How to use VGG in pytorch

PytorchHow-ToBeginner · 3 min read

How to Use VGG Model in PyTorch: Syntax and Example

To use VGG in PyTorch, import it from torchvision.models and load a pretrained version with vgg16(pretrained=True). You can then use it for feature extraction or fine-tuning by passing input tensors through the model.

📐

Syntax

The VGG model is available in PyTorch's torchvision.models module. You can load a pretrained VGG16 model using vgg16(pretrained=True). The model expects input images as tensors of shape (batch_size, 3, 224, 224) with pixel values normalized.
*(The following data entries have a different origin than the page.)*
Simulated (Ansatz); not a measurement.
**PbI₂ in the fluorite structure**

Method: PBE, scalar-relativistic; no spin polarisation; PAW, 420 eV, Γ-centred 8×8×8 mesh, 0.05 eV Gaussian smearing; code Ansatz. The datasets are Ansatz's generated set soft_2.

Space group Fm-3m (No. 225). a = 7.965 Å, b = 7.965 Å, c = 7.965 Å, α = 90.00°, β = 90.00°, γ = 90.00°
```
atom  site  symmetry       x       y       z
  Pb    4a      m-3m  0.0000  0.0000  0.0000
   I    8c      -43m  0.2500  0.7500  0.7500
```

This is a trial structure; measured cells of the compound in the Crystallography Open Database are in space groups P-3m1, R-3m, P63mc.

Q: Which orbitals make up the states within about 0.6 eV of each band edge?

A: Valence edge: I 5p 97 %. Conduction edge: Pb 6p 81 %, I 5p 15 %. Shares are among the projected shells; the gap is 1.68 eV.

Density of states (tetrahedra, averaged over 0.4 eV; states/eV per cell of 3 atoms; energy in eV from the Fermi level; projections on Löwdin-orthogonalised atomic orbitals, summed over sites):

vgg16(pretrained=True): Loads the VGG16 model with pretrained weights on ImageNet.
model.eval(): Sets the model to evaluation mode for inference.
model(input_tensor): Runs the input through the model to get predictions.

python

from torchvision.models import vgg16
import torch

# Load pretrained VGG16 model
model = vgg16(pretrained=True)

# Set model to evaluation mode
model.eval()

# Example input tensor with batch size 1, 3 color channels, 224x224 image
input_tensor = torch.randn(1, 3, 224, 224)

# Get model output
output = model(input_tensor)

💻

Example

This example shows how to load the pretrained VGG16 model, prepare a random input tensor, run the model to get predictions, and print the output shape. The output is a tensor of size 1000, representing class scores for ImageNet classes.

python

from torchvision.models import vgg16
import torch

# Load pretrained VGG16 model
model = vgg16(pretrained=True)
model.eval()

# Create a random input tensor simulating a batch of 1 RGB image 224x224
input_tensor = torch.randn(1, 3, 224, 224)

# Run the model
output = model(input_tensor)

# Print output shape and first 5 scores
print('Output shape:', output.shape)
print('First 5 class scores:', output[0, :5])

Output

Output shape: torch.Size([1, 1000]) First 5 class scores: tensor([ 0.1234, -0.5678, 1.2345, -0.3456, 0.7890], grad_fn=<SliceBackward0>)

⚠️

Common Pitfalls

Not setting the model to eval() mode before inference can cause inconsistent results due to dropout and batch normalization layers.
Input images must be normalized with the same mean and standard deviation used during training (mean=[0.485, 0.456, 0.406], std=[0.229, 0.224, 0.225]).
Input tensor shape must be (batch_size, 3, 224, 224). Passing images without resizing or wrong channel order causes errors.
For fine-tuning, remember to set model.train() and adjust the final classifier layer if needed.

python

from torchvision import transforms
from PIL import Image
import torch
from torchvision.models import vgg16

# Correct preprocessing pipeline
preprocess = transforms.Compose([
    transforms.Resize(256),
    transforms.CenterCrop(224),
    transforms.ToTensor(),
    transforms.Normalize(mean=[0.485, 0.456, 0.406],
                         std=[0.229, 0.224, 0.225])
])

# Load image
image = Image.new('RGB', (300, 300))  # Dummy image
input_tensor = preprocess(image).unsqueeze(0)  # Add batch dimension

model = vgg16(pretrained=True)
model.eval()
output = model(input_tensor)

print('Output shape:', output.shape)

Output

Output shape: torch.Size([1, 1000])

📊

Quick Reference

Summary tips for using VGG in PyTorch:

Import from torchvision.models and load pretrained weights with vgg16(pretrained=True).
Preprocess input images: resize, crop, convert to tensor, normalize.
Set model to eval() for inference or train() for fine-tuning.
Output is a tensor of 1000 class scores for ImageNet.

✅

Key Takeaways

Load VGG16 pretrained model using torchvision.models.vgg16(pretrained=True).

Always preprocess input images with resizing, cropping, and normalization before passing to VGG.

Set model.eval() before inference to disable dropout and batch norm updates.

Output tensor shape is (batch_size, 1000) representing ImageNet class scores.

For fine-tuning, modify the classifier layer and set model.train() mode.